I sometimes find myself coming up against constraints or limitations imposed upon my software either through the tools that I’m using, or by a limited understanding of how to use those tools. In these situations we’re always given two options:

  1. Bend or reshape your solution to fit the constraint
  2. Maintain your design and overcome the limitation

A perfect example of this would be something as seemingly simple as sorting a collection of documents by ownership using MongoDB.

Let’s say we have a huge collection of documents in our database. An example document would look something like this:

{
  ownerId: "XuwWcLue9zom8DqEA",
  name: "Foo"
  ...
}

Each document is owned by a particular user (denoted by the ownerId field). On the front-end, we want to populate a table with these documents. The current user’s documents should appear first, secondarily sorted by the document’s name field, and all other documents should follow, sorted by their name.

Sorting by Ownership is Hard

There are a couple things going on here that make this a difficult problem. First thing’s first, “ownership” is a computed value. You can’t determine if a document belongs to a user until you receive some input from the user; specifically their ID.

Unfortunately, while there are tools that let us attach computed values to our documents, we can’t search or sort on those fields at a database level. This also means that we can’t paginate our data off of those calculated fields.
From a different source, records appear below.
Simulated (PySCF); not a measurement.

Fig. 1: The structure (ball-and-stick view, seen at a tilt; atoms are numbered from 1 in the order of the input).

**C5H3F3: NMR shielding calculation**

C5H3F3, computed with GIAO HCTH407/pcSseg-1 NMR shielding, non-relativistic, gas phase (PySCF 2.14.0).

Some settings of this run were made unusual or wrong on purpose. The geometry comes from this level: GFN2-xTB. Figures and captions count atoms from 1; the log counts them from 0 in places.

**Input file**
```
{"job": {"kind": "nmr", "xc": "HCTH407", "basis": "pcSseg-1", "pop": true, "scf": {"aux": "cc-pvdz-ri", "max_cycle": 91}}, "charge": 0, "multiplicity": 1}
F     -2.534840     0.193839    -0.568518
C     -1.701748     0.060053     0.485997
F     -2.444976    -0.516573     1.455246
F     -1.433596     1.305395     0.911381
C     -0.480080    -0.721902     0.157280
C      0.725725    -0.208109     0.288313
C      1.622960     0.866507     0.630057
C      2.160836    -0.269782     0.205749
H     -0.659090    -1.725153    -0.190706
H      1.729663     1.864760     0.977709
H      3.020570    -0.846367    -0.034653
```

The second issue is the size of our imaginary collection. If our collection were smaller, we could just pull everything into memory and (painfully) sort the documents ourselves:

Collection.find({}).sort(function(a, b) {
  if (a.ownerId === Meteor.userId()) {
    if (b.ownerId === Meteor.userId()) {
      return a.name < b.name ? -1 :
             a.name == b.name ? 0 : 1;
    }
    else {
      return -1;
    }
  }
  else if (b.ownerId === Meteor.userId()) {
    return 1;
  }
  else {
    return a.name < b.name ? -1 :
           a.name == b.name ? 0 : 1;
  }
});

Unfortunately, we have a very large number of documents, so pulling them all down into memory at once is unfeasible. This means that we need to sort and paginate our data in the database. See issue #1.

This leaves us with two options as application developers:

  1. Change our application design to better fall in line with the restrictions MongoDB imposes upon us. For example, we could show two separate tables - one of documents we own sorted by name, and another of documents we don’t own sorted by name.
  2. Fight back!

Let’s choose option #2.

Encoding Ownership In The Document

The fundamental problem that we’re facing here is that everything we want to sort on needs to live on the document we’re sorting. This means that if we want to sort on ownership, ownership for each user needs to be encoded into each document. This can be a little mind-bending to consider.

At first, you may be thinking that ownership is already encoded through the ownerId field. Unfortunately, ownerId only tells us the owner’s ID, not whether the current user’s ID matches that ID. We need to somehow store that calculation on the document to be able to use it in an actionable way.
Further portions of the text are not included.